Tehachapi's Online Community News & Entertainment Guide
The Forde Files No 155
In an analysis of the amended California Voting Rights Act, Marguerite Mary Leoni and Christopher E. Skinnell, writing for the League of California Cities, cite the cities of Dinuba (population 23,961, Tulare County) and Santa Paula (population 30,335, Ventura County) as examples of "small jurisdictions" that underwent federal voting rights litigation. The city of Tehachapi, now on an accelerated track to switch from an at-large to by-district City Council election process to satisfy a voting rights challenge, logically might come under a "mini-city" category.
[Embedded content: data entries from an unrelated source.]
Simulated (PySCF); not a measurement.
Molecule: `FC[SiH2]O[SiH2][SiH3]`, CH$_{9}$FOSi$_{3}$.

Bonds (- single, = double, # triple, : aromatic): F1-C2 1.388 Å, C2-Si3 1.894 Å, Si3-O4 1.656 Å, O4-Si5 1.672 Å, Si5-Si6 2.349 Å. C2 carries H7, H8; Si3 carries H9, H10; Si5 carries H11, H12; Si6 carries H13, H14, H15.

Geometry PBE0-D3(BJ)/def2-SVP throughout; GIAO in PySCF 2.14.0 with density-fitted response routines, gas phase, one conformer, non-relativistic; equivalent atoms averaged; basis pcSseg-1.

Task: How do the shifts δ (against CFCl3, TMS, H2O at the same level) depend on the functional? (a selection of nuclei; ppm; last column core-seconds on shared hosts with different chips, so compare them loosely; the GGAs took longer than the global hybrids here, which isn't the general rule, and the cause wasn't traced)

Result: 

Tehachapi's population is approximately 9,000. If one includes the population of the California Correctional Institution, which the city annexed and which is 11 miles from the city proper, the population rises to roughly 14,000 (the prison population fluctuates daily). City special counsel Youstina Aziz of the firm Richards, Watson & Gershon said at the Sept. 18 City Council meeting that the prison population will not be counted in determining the new election districts, as the inmates cannot vote.
According to the Kern County Registrar of Voters, currently 4,355 active voters live in the city of Tehachapi. A total of 5,107 residents voted in the last general election, on Nov. 8, 2016, for four City Council seats. The seeming anomaly in numbers arises from the non-static nature of the voter rolls, as the numbers change constantly. The Kern County Registrar of Voters office said that as of Sept. 26, a cumulative 2,654 Tehachapi residents have cancelled their voter registrations. They either moved or simply are not registered any more. An additional 606 are on the inactive list, a result of undeliverable mail to the voter's address.
Kern County Elections Process Supervisor Sara Webb said that in Kern County, only the city of Bakersfield has election wards, and "all the other incorporated cities in Kern County are at-large."
The city of Tehachapi has hired Dr. Justin Levitt, vice president of the National Demographic Corporation, to divide up the city into five legally acceptable "nearly equal" sections of population. If the active voters were divided equally (not a requirement under the legal criteria for establishing districts), each district would have 871 voters.
In the by-district system, candidates must live in the district he or she represents. Voters can cast ballots only for the candidate from their district and cannot vote for any of the other candidates. If there is only one candidate running from a given district, that candidate will win automatically. If no candidate steps up from a district to run, the City Council will appoint a person from the district to serve in that seat, or the position will go vacant, leaving the voters of that district with no representation and no control over who else sits on the Council.
A letter to the City Council from Malibu attorney Kevin Shenkman triggered the city's reluctant scramble to dump Tehachapi's at-large election system for the districts. Shenkman, representing the San Antonio-based Southwest Voter Registration Education Project, alleges the at-large system dilutes minority votes.
The next public hearing on the process, featuring draft maps of Council districts, is 6 p.m., Oct. 9 at Wells Education Center board room , 300 S. Robinson.